4 ISSUES · RELEASED ON MATERIAL CHANGE

What moved in trade policy, translated from legal authority into operating decision.

Tariff Terrain briefs run roughly 200 words per issue, in two columns: what happened, and what to do about it. The framing is calibrated for CFOs and operating partners — what changes for the next pricing cycle, the next supplier conversation, the next board meeting.

Issues are released when material changes occur, typically once per week. No marketing sequences, no aggregation of secondary coverage, no AI-generated commentary. Sources are cited at the bottom of every issue.

ISSUE 04 · SECTION 301 FORCED LABOR

USTR proposed duties on 60 trading partners. The window to influence the rate closes July 6.

On June 2, USTR released findings on its Section 301 forced-labor investigations, determining that 60 economies failed to impose and enforce prohibitions on forced-labor goods. The proposal sets two rates: 10% and 12.5%. Six partners with existing commitments (Canada, Ecuador, the EU, Indonesia, Mexico, Pakistan) and a set of ART and partial-commitment economies draw 10%; the remaining 46 face 12.5%, including China, India, Japan, South Korea, Thailand, and Vietnam.

No implementation date is set, but duties are expected to take effect by July 24, when the Section 122 surcharge expires. This is the durable replacement for the litigated IEEPA regime: Section 301 holds for four years before mandated review and is materially harder to challenge in court. Current indications are that these duties may stack with other Section 301 measures, while Section 232 duties remain non-cumulative.
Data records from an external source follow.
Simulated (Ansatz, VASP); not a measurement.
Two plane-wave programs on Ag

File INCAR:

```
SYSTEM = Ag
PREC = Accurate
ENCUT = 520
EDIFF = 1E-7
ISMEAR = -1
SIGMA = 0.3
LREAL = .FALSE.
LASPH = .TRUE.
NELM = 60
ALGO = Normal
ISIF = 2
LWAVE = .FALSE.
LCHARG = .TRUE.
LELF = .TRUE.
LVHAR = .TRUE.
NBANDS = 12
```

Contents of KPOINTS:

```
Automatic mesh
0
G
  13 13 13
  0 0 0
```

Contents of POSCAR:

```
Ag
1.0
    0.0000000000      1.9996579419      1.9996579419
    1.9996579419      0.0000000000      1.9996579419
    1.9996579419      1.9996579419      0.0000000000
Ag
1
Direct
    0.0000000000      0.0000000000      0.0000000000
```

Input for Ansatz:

What to do now. The hearing-and-comment window is the lever. Requests to appear at the July 7 hearing are due June 22; written comments are due July 6. The Section 122 product exclusion list is expected to carry over, so the comment record will shape any exclusion framework applied here. If you have concentrated exposure in a targeted economy, this is a narrow, real opening to argue for an exclusion or preferential treatment before rates are fixed.

Model the 12.5% case across your sourcing footprint now, not after implementation. A separate Section 301 action on excess capacity covering 16 economies is expected in the coming weeks. The diversification away from China sits inside the same posture.

ISSUE 03 · SUPREME COURT IEEPA RULING

The IEEPA ruling did not end the tariff regime. It opened a refund window and reset the legal basis.

On February 20, the Supreme Court held in Learning Resources v. Trump that IEEPA does not authorize tariffs, invalidating roughly $166 billion in duties collected across 53 million entries. The same day, the administration replaced the lost authority with a 10% Section 122 surcharge, in force February 24 through July 24, 2026. The mechanical effect on go-forward cost is largely unchanged. The strategic effect is a refund question: importers who preserve their claim on IEEPA-paid entries can recover, and those who let the procedural windows lapse cannot, regardless of how the pending appeal resolves.

The Federal Circuit's posture on whether refunds extend beyond named plaintiffs is the determinant variable. A universal order would change the recovery math for every importer that paid IEEPA duties; a plaintiff-only outcome would reward those who filed.

What to do now. Three things. First, file CAPE Phase 1 claims on unliquidated entries and those within 80 days of liquidation. Second, protest liquidated entries within the 180-day window before it closes. Third, separate IEEPA-authority duties from Section 232, 301, 122, and AD/CVD duties, which are not affected by the ruling and are not recoverable through this mechanism.

The cost is procedural. The downside of not filing is a closed door if the Federal Circuit limits relief to those who preserved. The upside scales with how aggressively you preserve.

ISSUE 02 · USTR SECTION 301 EXPANSION

The China-diversification trade just got investigated.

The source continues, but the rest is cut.